Computation of turnover for share/derivatives trading & applicability of Section 44AD

Computation of turnover for share/derivatives trading and applicability of Section 44AD. AO to either follow ICAI guidance note on tax audit or compute turnover based upon evidence on record – ITAT

ABCAUS Case Law Citation:
ABCAUS 2791 (2019) (02) ITAT

According to the Guidance Note of ICAI on Tax Audit under Section 44AB of the Income-tax Act, 1961 “Sales”, “Turnover” and “Gross receipts” being commercial terms, should be construed in accordance with the method of accounting regularly employed by the assessee. As per the said Guidance Note, the method of accounting followed by the assessee is relevant for the determination of sales, turnover or gross receipts.

The said Guidance Note also prescribes the manner of determining turnover or gross receipts in respect of transactions in shares, securities and derivatives.

With regard to speculative transactions, (i.e. transaction in which a contract for the purchase or sale of any commodity, including stocks and shares, is periodically or ultimately settled otherwise than by the actual delivery or transfer of the commodity or scrips ) the Guidance note states that in such transactions though the contract notes are issued for full value of the purchased or sold asset the entries in the books of account are made only for the differences. Accordingly, the aggregate of both positive and negative differences is to be considered as the turnover of such transactions for determining the liability to audit vide section 44AB.

The instant judgment of the Tribunal deals with the following two issues:

(a) The computation of turnover in respect of trading of shares/derivatives

(b) Applicability of Section 44AD for deeming provisions of net profit and Audit liability under section 44AB of the Income Tax, 1961.

In the instant case, the assessee had challenged the order of the CIT(A) in upholding the order of the Assessing Officer (AO) in computing the turnover and making addition by applying profit rate of 8% of deemed income under section 44AD of the Income Tax Act, 1961 (the Act).

The assessee was a salaried employee and was also engaged in share trading. However, the income from the share trading had not been declared by assessee in his return.

The A.O. asked the assessee to furnish details of shares and derivative transactions made in equity shares. The assessee furnished details of trading equity share and derivative transactions made.

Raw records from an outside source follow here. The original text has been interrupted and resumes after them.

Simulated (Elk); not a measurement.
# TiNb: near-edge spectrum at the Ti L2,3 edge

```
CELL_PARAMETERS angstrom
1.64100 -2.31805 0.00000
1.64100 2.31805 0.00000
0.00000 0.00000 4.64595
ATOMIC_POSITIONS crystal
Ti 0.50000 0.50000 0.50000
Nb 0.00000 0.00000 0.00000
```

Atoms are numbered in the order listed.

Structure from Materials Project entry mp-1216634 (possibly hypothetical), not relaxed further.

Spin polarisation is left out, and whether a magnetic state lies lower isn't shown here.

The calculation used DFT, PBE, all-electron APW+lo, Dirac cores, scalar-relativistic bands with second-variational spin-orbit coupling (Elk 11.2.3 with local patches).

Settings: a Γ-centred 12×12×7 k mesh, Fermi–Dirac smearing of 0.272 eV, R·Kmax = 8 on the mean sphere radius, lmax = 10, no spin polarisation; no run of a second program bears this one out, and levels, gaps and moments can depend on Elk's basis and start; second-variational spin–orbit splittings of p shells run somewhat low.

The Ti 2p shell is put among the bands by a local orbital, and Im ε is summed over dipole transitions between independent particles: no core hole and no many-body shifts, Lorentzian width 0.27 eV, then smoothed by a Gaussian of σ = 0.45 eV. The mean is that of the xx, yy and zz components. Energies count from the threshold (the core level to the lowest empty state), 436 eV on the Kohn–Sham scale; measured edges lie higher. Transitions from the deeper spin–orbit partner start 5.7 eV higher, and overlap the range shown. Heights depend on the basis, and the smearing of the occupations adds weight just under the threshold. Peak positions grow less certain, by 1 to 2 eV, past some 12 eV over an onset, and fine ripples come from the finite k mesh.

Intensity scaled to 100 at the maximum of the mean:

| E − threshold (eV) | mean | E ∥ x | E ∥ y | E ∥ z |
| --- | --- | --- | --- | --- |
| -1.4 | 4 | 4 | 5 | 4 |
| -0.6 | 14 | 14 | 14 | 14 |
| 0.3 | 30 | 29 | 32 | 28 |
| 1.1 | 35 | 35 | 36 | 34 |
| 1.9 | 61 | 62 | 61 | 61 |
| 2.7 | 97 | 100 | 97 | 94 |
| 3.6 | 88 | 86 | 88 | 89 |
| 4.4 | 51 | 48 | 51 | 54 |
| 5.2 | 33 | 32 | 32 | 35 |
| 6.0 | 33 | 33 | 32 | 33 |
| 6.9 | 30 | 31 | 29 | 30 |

The assessee was further asked to explain why income from derivatives has not been shown in the return of income, to which, the assessee explained that since it was a case of loss, to which assessee did not intend to brought forward for set-off in the forthcoming years, therefore, loss was not declared in the return of income.

The AO noticed that the assessee had not got his accounts audited and neither he declared his business income at the rate of 8% of the gross receipts.

The assessee claimed that Section 44AD would not apply and that assessee earned loss.

The AO noted that in the case of share trading, the ICAI guidance note on tax audit under Section 44AB of the Income Tax Act is not adopted or recognised by the Income Tax Department, thus, it had no binding effect. However, the AO took the notice of the same and applied it to some extent.

The AO noted that the term “gross receipts” for the purpose of turnover has not been defined in the Act. The AO was of the view that normally, sales is an integral part of turnover. Sales in general mean purchase plus loss/profit. In the case of share trading, the assessee did the business just applying small amount against large scale purchases just applying margin money.

The AO noted that the assessee made total gross transactions (including both sale and purchase) of about Rs.11.67 crores, against which, assessee had invested fresh capital in purchase Rs. 10 lacs plus loss of Rs. 67,82,571/-. The A.O. then determined the turnover of assessee partly in the light of guidance note of ICAI and computed the total turnover of assessee at Rs.77,82,571/-.

The AO then referred to Section 44AD of the Act and held that these provisions were applicable to the assessee. Therefore, he computed a deeming profit by applying profit rate of 8%.

The CIT(A) dismissed the appeal of assessee holding that Section 44AD was applicable to the case as the assessee did not maintain the books of accounts and did not get the accounts audited.

The Tribunal opined that the margin money could never be the turnover of assessee and therefore, addition to that to the turnover was wholly unjustified.

The Tribunal further observed that the AO in the assessment order had referred to guidance note on tax audit under Section 44AB of the Act published by ICAI, but noted that it had not been recognised by the Department, therefore, same were not binding upon the Department. The AO, however, taken note of the same and applied to some extent for the purpose of computing the turnover of the assessee.

The Tribunal opined that the AO could not have gone in both ways. Either AO should do his own calculation based upon evidence and material on record to calculate the turnover of assessee for the purpose of making the addition or he should follow guidance note on tax audit published by the ICAI. No other basis had been shown by the AO for computing total turnover of the assessee.

The Tribunal opined that the AO had also not given any finding based on material and evidence on record if assessee had suffered loss in the share trading transactions. Therefore, to the extent of computing total turnover of assessee, the matter needed re-investigation.

Accordingly, the Tribunal set aside the orders of the authorities below and directed the AO to reduce Rs.10 lacs from the total turnover as computed in the assessment order. The AO was further directed to re-calculate the turnover of assessee based on evidence and material on record and give specific finding on the submissions made by assessee before him.